Stephen Fry: Heroes
Who are your heroes?
I think all the people I admire, are themselves, people who admire others. I have very little time for people who don't have heroes. I once heard someone-quite well known, I won't tell you who it is- say "no I don't have any heroes,". I said, that's naff, having heroes. I'm unafraid of worship of others, I mean not unconditional worship; very often, they're faults. My heroes are quite obvious, they're very common to people of my age and culture and generation. People like, Winston Churchill, and Oscar Wilde, if you like, they're hard to avoid. The more surprising ones, I suppose would be, I've always admired enormously, and I met her once and it sent me into a slight shiver; Martina Navratilova. I'm not quite sure why, it's certainly not sexual, I can assure you. It's not because I'm an avid tennis fan, it's something to do with her mixture of competitiveness... I'll tell you what it is, I'll tell you that my heroes are human beings who are a hundred percent themselves all the time. My heroes don't have that self conscious look about them where you think they know someone's watching them, and they're, in that sense more like an animal. A tree frog spends all its time being a tree frog, it doesn't wake up in the morning saying "am I a good tree frog, or a bad tree frog? Do I do well? Gosh, I wish I were a walrus." They just get on with being a tree frog. And Martina Navratilova is a supreme example of just someone who is herself at all times. She brings herself to the party.
What qualities do your heroes have?
I like heroes who are generous. It always saddens me when you find a great artist who is also a son of a..., because it seems naive to say so, but you always expect a hero who's capable of great art or great achievement to have the insight to know how to deal with other people properly and be generous. You read of Dickens beating his wife, you think, "how could someone who exposes the folly, vanity, wickedness and weakness of others so brilliantly, not be more generous and behave better? How bizarre. If he was a character in his own book he would hate himself. How can that be? Why can Wagner be such a great artist? He produced the most perfect art of the nineteenth century, but he was a pig". It's really annoying to me, that.

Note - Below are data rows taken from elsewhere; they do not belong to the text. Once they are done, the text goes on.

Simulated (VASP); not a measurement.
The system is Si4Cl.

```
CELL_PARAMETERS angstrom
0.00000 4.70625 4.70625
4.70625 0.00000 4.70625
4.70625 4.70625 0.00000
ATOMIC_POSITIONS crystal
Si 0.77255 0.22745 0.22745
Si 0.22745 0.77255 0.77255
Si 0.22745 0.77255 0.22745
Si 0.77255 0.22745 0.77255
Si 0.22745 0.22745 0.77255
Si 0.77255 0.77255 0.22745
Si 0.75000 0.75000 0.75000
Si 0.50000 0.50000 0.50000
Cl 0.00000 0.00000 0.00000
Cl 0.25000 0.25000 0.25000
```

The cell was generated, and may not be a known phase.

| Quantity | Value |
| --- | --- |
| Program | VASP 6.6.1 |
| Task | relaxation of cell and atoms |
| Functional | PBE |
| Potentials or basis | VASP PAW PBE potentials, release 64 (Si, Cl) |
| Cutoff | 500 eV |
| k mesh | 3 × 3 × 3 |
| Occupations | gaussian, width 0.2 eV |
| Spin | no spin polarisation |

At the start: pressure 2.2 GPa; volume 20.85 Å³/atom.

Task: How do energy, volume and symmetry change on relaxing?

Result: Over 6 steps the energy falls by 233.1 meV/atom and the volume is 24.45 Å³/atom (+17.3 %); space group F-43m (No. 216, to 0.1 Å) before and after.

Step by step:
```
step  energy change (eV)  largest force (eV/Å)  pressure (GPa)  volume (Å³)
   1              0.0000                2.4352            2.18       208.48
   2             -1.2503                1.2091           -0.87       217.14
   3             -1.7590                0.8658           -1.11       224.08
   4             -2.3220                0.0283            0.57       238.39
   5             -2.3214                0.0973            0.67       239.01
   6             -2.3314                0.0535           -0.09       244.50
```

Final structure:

Where does your inspiration come from?
I suppose because I was not, physically very adept at school, and because I was not musically very adept, the one thing that I felt was my domain was language, and I drew inspiration from it. I loved words, not necessarily the power or the knowledge or even the reason that one could employ them to impart and to generate, but actually the physical texture of words, and the dance words led on the tongue, the way words could be used to seduce, to amuse, to entertain, I'm naturally talking of Wilde- I remember seeing a film of the Importance of Being Earnest, and the character of Algernon saying "Would you be in any way offended if I said that you seem to me to be the visible personification of absolute perfection?". I was about ten; I remember thinking 'Good God! I did not know that language could do that. That you could do that with words. You could make something so beautiful.' That it was like a dance coming out of the tongue. It was just the most seductive and beautiful thing. So I set myself to the pleasure of language; poetry and reading, and being amused by the sheer rhythms, just the sound of words hitting the tip of the tongue. And so my greatest influences and inspirations were people who used language magisterially and brilliantly, sometimes lightly, like P.G Woodhouse, but with exceptional skill and caused great wonder.
How do you make big decisions?
I would always say that when I make decisions, and this sometimes surprises people, because they think of me, if not as an intellectual, certainly as some sort of poncy person who uses long words a lot, and possibly therefore analytical, I think feelings is always held primacy in making decisions, they always do. So it's really that problem I've mentioned before on one that you run up against all the time in life, is identifying your own feelings to make decisions. It's so odd you'd think you'd be able to more easily than identify what you know, but its a lot easier to know what you know than it is to know what you feel. Am I happy at this moment? Would I be happy doing that? Do I feel ashamed of this? Or is it embarrassment? Is it guilt? There are different things, different feelings. What am I really feeling? Am I really angry with this person, or do just think I ought to be angry and therefore I'm puffed up in this faux anger? Very hard to say. Do I love this person? Hell, that's the hardest one of all. Do I want to be loved, more than I want to love? All these questions. Absolute, they're the ones, the only ones really, that matter to one.
How do you live up to your responsibilites?
My responsibilities are the many things that I have to do every day that I don't want to do, and very often I look at my diary and I see I'm doing some afternoon speech, or I've got to go, and I would desperately love to hear the phone go, and someone say it's been cancelled. I get very close to thinking, 'can I pretend I've got flu, can I say I'm ill?' And then think, 'No I can't'. Duty, obligation, responsibility, these are all words that I've fought against all my life, because I'm not sure how true they are. If you feel you're doing something out of responsibility then don't do it. But do project how you'll feel if you don't do it, and then realize that actually, the responsibility is something you want to do. So, me cancelling things, me not doing the things I've agreed to do, me reneging on my word, would make me deeply unhappy. It's the point, I suppose. Even unhappier than having to turn up and do it. And I think drugs and alcohol are things that overcome a sense of responsibility, you no longer care so much about whether or not you let people down. And so I think that's one of their dangers, is that it stops you having a sense of responsibility, really. We used to say it degenerates the moral self-- the Victorians used to say of alcohol, or of drug users. It's not quite that, I think it's sadder; you don't care. And ultimately not caring about yourself is not caring about other people. When you're not caring about letting other people down, it means you don't care living with yourself, having let people down. Cause we all know that any purpose of virtue is to be happy, I mean that's the earliest philosophy of Plato, exactly that. Noticing that virtue of itself is not the end; happiness is the end. And its very hard to be happy if you're not good, facing responsibilities, and its very easy to be good if you're happy.